What is Governance?
Governance is the system of frameworks, roles, responsibilities and decision-making processes through which organisations direct, evaluate and control their information provision, technology and processes.
Governance determines who decides what, on what basis, and with what mandate — and thereby forms the backbone of control and coherence in digital environments.

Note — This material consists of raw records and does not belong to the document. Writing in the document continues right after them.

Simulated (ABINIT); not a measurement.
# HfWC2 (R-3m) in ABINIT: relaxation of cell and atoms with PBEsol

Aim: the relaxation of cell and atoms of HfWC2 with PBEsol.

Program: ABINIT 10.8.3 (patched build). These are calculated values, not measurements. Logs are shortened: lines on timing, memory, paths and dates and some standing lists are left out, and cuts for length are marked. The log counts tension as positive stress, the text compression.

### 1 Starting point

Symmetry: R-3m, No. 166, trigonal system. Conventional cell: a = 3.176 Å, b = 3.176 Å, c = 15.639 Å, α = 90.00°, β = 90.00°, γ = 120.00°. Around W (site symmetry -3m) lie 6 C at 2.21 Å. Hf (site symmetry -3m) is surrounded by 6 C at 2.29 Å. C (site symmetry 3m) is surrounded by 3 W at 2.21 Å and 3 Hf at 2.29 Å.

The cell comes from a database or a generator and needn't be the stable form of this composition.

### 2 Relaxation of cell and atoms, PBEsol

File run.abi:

🧠 Why is Governance important?
| Reason | Explanation |
|---|---|
| Accountability | Clear ownership over systems, data and processes |
| Risk management | Governance helps manage technical, legal and ethical risks |
| Coherent decision-making | Prevents fragmented choices and unnecessary costs |
| Oversight and accountability | Essential for Compliance, audits and transparency |
| Direction and prioritisation | Sets the strategic course for digitalisation, innovation and standardisation |
🧱 Governance in layers
Governance can be applied at different levels:
| Level | Examples |
|---|---|
| Strategic | Vision, policy, architectural frameworks (NORA, BIO, enterprise governance) |
| Tactical | Programmes, portfolio management, information policy, sourcing |
| Operational | Project steering, Lifecycle Management, patch management, access management |
This layering often aligns with models such as COBIT, ISO 38500 and TOGAF.
🔄 Governance and Architecture
Governance and architecture are closely linked:
- Architectural principles provide directional frameworks for decision-making
- Governance ensures compliance, ownership and decision-making
- Within NORA, GEMMA, WILMA and MARIJ, architectural governance is a standard component
| Architectural framework | Governance component |
|---|---|
| NORA | Principles and models are anchored through governance |
| PETRA | Provinces formalise ownership and decision-making authority |
| WILMA | Describes roles for changing or adopting building blocks |
🏭 Governance in an OT context
In Operational Technology (OT), governance is becoming increasingly important:
| Governance question | Relevance in OT |
|---|---|
| Who owns a PLC? | Determination of ownership, management, documentation |
| Who decides on firmware updates? | Trade-off between safety, stability and maintenance |
| Who manages network segmentation? | Role allocation between IT, OT and security |
| Who carries out audits? | Governance of oversight against IEC 62443, BIO or security policies |
Without governance, OT often remains “out of view” in organisational policy — with risks of ambiguity, underinvestment or vulnerability.
🔐 Governance and security
| Security topic | Governance role |
|---|---|
| Security by Design | Governance ensures it is mandatorily applied |
| Privacy by Design | Governance ensures privacy is considered from design onwards |
| Cybersecurity | Governance defines policy, oversight and incident accountability |
| Patch management | Who is allowed to update what, and under what conditions? |
📌 In summary
Governance is the management structure behind technology. It provides control, direction and accountability — in both IT and OT — and is crucial for reliable, secure and future-proof information provision.